WASHINGTON, D.C. -- Women have consistently been more likely than men to say they approve of President Barack Obama's job performance since his administration began in January 2009. Regardless of changes in the president's overall approval rating over the past three years, which has ranged from a monthly low of 41% to a high of 66% among all Americans, the gender gap each month has generally held steady at about five to six percentage points. Most recently, in April, 50% of women approved of Obama's performance, vs. 44% of men.
Gallup data from May 3-7 show Obama with an eight-percentage-point lead over Republican rival Mitt Romney among women nationwide, while Romney leads Obama among men by 12 points. Controversies over funding for contraception and abortion have led Democratic leaders to accuse Republicans of being insensitive to women's concerns. However, the trends above suggest that Obama's current advantage among women reflects long-term differences, rather than any recent shifts among women generated by these debates -- at least through April.
Additionally, the gender gap is not unique to Obama -- trends dating back through the Bush and Clinton administrations show that women are consistently more likely than men to approve of Democratic presidents, and men, in turn, are more likely to approve of Republican presidents.
Gender Gap Related to Party Identification
Women's greater likelihood than men to approve of Obama is related to two aspects of party identification. First, women are significantly more likely than men to be Democrats, while men are more likely than women to classify themselves as political independents. About one in three women (34%) identify themselves as Democrats vs. about one in four men (25%), in Gallup Daily tracking surveys through the first four months of 2012. Because Democrats are much more likely than Republicans or independents to approve of Obama, this helps explain some of the gender gap in presidential approval.
Within each of the two major parties, the gender gap virtually disappears. That is, Republican women are not significantly more likely than Republican men to approve of Obama, and the same is true of Democratic women vs. men.
However, the other aspect contributing to the gender gap is that women who identify as political independents are slightly more likely than their male counterparts to approve of Obama. Here also, the gap has been consistent since the early days of Obama's presidency, at about four percentage points. Forty-six percent of female independents in April 2012 approved of Obama, vs. 42% of male independents.
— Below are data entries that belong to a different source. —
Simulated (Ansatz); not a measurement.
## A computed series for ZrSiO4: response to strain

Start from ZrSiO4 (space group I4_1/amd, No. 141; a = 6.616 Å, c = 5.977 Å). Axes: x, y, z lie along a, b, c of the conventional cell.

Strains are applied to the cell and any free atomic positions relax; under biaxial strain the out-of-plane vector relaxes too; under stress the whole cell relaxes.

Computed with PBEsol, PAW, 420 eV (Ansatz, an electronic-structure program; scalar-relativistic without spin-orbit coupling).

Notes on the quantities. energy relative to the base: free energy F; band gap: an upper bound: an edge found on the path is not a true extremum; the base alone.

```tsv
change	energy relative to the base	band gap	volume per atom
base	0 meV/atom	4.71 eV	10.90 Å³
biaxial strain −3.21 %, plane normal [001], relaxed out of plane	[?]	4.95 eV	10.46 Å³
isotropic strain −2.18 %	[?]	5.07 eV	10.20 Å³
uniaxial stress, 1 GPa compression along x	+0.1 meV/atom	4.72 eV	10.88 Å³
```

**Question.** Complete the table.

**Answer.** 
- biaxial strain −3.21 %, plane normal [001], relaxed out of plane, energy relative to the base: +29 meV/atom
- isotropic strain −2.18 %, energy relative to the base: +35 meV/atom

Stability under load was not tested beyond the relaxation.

Single and Highly Educated Women Most Likely to Approve of Obama
Gallup's long-term trends also reveal consistent differences by subgroup in women's likelihood to approve of Obama's job performance. Those differences are particularly evident in terms of marital status; since the start of the current administration, single, never married women have been much more likely than married women to approve, with divorced women falling in between. Approval has been rising among all three groups in tandem over the last six months, offering little evidence that the recent flap over contraception has disproportionately influenced single women.
These differences are partly a function of single women's younger average age -- young Americans of both genders are more likely than their elders to approve of the president. That's not the whole story, however, as single women within each age category are more likely than married women to say they approve. That may be because marriage is associated with a number of factors that predict the more conservative values associated with the Republican Party, including higher religiosity.
The gender gap in presidential approval is widest among Americans at higher income and education levels. Among the least-educated Americans, for example, men and women are similarly likely to approve of Obama, while there are substantial gender gaps among college graduates and those with postgraduate education. Almost two-thirds of women with postgraduate education (64%) approved of Obama's job performance in April, compared with 53% of men, putting the former on par with single women as one of the president's most supportive demographic groups.
Long-term trends in presidential approval show that Obama's advantage among women isn't a function of his own appeal or that of his administration's policies, but partially relates to the fact that women tend to be more Democratic than men in their party orientation and, accordingly, more favorable toward Democratic presidents. These structural differences have been remarkably consistent through overall changes in the president's approval rating, and through the recent controversy over contraception.
The question remains as to whether the gender gap will be a significant factor in this year's presidential election. It may be, as the Obama campaign addresses the challenge of encouraging high motivation and high voter turnout among all women, while maintaining the preference gap he enjoys among independent women. Additionally, Obama will need to convert much of his approval among younger, single women -- a group that would generally be less likely to vote than older women -- into support at the ballot box.
Explore President Obama's approval ratings in depth and compare them with those of past presidents in the Gallup Presidential Job Approval Center.
Results are based on telephone interviews conducted as part of Gallup Daily tracking April 1-30, 2012, with a random sample of 14,731 adults, aged 18 and older, living in all 50 U.S. states and the District of Columbia.
For results based on the total sample of national adults, one can say with 95% confidence that the maximum margin of sampling error is ±1 percentage point.
Interviews are conducted with respondents on landline telephones and cellular phones, with interviews conducted in Spanish for respondents who are primarily Spanish-speaking. Each sample includes a minimum quota of 400 cell phone respondents and 600 landline respondents per 1,000 national adults, with additional minimum quotas among landline respondents by region. Landline telephone numbers are chosen at random among listed telephone numbers. Cell phone numbers are selected using random-digit-dial methods. Landline respondents are chosen at random within each household on the basis of which member had the most recent birthday.
Samples are weighted by gender, age, race, Hispanic ethnicity, education, region, adults in the household, and phone status (cell phone only/landline only/both, cell phone mostly, and having an unlisted landline number). Demographic weighting targets are based on the March 2011 Current Population Survey figures for the aged 18 and older non-institutionalized population living in U.S. telephone households. All reported margins of sampling error include the computed design effects for weighting and sample design.
In addition to sampling error, question wording and practical difficulties in conducting surveys can introduce error or bias into the findings of public opinion polls.